I think this is one of a few experiences that has tainted my view of teachers (sadly). It's a real shame as I do think this behaviour has had a lasting impact and has reinforced the confusion I have experienced. 

Another reason why people scare me I think is partially down to the anxiety I experience on a day to day basis. Bad experiences reinforce the anxiety and you end up in a vicious circle. When you are anxious, it very hard to imagine things otherwise. It's like my brain is lying to me and anxiety is telling me something else, when I know quite a bit of the time that is not true. I have to admit, I have lived with being anxious so long now it does feel sort of normal, and knowing the difference between being worried (2/10) and anxious (at least a 7/10) is quite profound, even if I am told otherwise! When anxiety is in full swing, the irrational becomes valid, if still illogical, and it becomes hard to make sense of the world. Things that I could normally handle become very challenging: insurmountable and drowning at the same time. The feeling of being frozen to the floor and not knowing what to say, what to do and everything being very overwhelming. Everything feels out of reach and unobtainable. I feel like a pressure cooker.

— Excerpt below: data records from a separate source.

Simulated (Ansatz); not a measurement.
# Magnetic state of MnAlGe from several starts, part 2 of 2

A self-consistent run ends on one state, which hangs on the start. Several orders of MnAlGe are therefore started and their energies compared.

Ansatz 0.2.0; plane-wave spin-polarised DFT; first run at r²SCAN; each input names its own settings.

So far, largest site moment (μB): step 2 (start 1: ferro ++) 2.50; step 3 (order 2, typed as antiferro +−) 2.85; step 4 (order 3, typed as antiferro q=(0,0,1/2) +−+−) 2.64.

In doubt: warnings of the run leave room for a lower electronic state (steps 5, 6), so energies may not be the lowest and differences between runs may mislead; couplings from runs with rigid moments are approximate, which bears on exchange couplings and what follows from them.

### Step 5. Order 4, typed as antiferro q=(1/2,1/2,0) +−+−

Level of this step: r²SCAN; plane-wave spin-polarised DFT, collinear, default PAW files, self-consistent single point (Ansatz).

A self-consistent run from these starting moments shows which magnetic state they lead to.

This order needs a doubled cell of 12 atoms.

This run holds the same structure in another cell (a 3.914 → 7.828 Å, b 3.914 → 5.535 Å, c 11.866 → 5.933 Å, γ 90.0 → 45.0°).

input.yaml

I think the final thing that is worth mentioning is the fear of offending people. I seem to have a knack of sometimes saying things that are not meant to be offensive, but might end up being so. I'm also super sensitive as mentioned above so it's a bit of a catch 22 and makes me feel a bit of a hypocrite to be honest. I sometimes don't know what I've done to merit being 'offensive' and people won't tell me in a way that isn't "why didn't you see that"... um, well I didn't? I wouldn't have done it otherwise. I often do not feel comfortable when first meeting someone for the first time or if someone randomly entrails me in conversation, to be point that I will run and hide, normally I like to watch or observe so I can see how I can fit in and to reduce my fear. But however helpful this may be, there are still times I really don't feel comfortable or really put on the spot. This doesn't just happen in person: online is just as bad. I'm always double checking what I say and how it is said, and it increases by x100 if someone snaps back - or I see someone as snapping back or being defensive, even if they are not. It's almost as if there's a calmer setting (note the comparative) and a very anxious setting with nothing in between, just a rapid jump up. Currently I'm not using twitter as much as I'm finding it just too anxiety provoking and 140 characters really does squeeze what you say to be really direct and can squeeze things out of context. Doesn't mean I won't use it more in the future, September's always a bit full on. Equally, checking my emails when I have a response to something I've asked: have I caused offence? Did I say anything wrong?! I'm always thinking I did at the moment and I'm manually having to tell myself the world is not out to get me, but rather most people are nice and I will not always be offensive or 'off'.

Don't get me wrong, I have good days and bad days, I just seem to be in a 'worse' phase at the moment. But this is always there to some degree and it does get in the way. Yet in spite of me being scared, I do actually like people when I'm not mid-panic or confused and studying people is fascinating. I just wish that people knew the rational behind some of the things that I experience (above) and that just because you cannot see it, it's still there. Some people do feel OK to talk very openly about their struggles, however I'm not someone that can do that, verbally or on social media. It's somewhat easier through a piece of prose like this as I have time to reflect and make sense of it and not be put on the spot. I'm a reflector, not a jump in and tell you immediately person and that is just part of who I am. We are not all reflectors, neither all immediate responders. Therefore I will make as far as I can a space that works best for me.